He has repeatedly called for what he describes as a “regime change” at the Fed, pressing for clearer limits on crisis interventions and a reassessment of how monetary policy influences asset prices and risk-taking.
A different tone on Bitcoin and digital assets
Warsh has also taken a more open stance on Bitcoin than Powell, who has often downplayed the cryptocurrency’s broader economic relevance. In a July discussion hosted by the Hoover Institution, Warsh pushed back against the idea that Bitcoin threatens the Fed’s control over the economy.
Instead, he suggested that decentralized assets could serve as a form of market discipline, rather than a direct challenge to central bank authority. That view has drawn attention from crypto investors who see his nomination as potentially less hostile to the sector.
Market reaction and the gold debate
The announcement landed amid broader repricing across risk assets, including Bitcoin, as investors weighed the possibility of a more hawkish Fed leadership and renewed concerns about a partial US government shutdown.

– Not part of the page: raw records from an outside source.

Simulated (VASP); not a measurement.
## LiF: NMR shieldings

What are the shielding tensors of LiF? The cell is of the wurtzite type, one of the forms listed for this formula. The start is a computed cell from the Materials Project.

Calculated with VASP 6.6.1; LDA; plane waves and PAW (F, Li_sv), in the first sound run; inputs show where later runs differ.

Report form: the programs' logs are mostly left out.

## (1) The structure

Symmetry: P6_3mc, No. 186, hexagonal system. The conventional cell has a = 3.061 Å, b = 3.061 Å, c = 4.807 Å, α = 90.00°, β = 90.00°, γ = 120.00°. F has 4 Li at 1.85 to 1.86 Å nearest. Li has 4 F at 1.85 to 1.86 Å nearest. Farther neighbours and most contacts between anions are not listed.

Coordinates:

Gold prices also came under pressure, though prominent gold advocate Peter Schiff argued the sell-off was being misattributed. Schiff said the decline in gold and silver had “nothing to do” with Warsh’s nomination, adding that Trump would not have selected him if he truly believed Warsh would pursue aggressively tight policy. Even the Fed’s most hawkish members, Schiff said, remain “doves” by historical standards.
What happens next
Warsh’s nomination now heads to the US Senate, where lawmakers are expected to probe his past criticism of the Powell Fed, his views on regulation, and his approach to crisis management. Hearings are likely to focus on whether he would tighten policy more quickly than his predecessor and how he would balance inflation control with financial stability.
For markets, the confirmation process itself could be as important as the final vote, offering clues about how a potential Warsh-led Federal Reserve might steer monetary policy in the years ahead.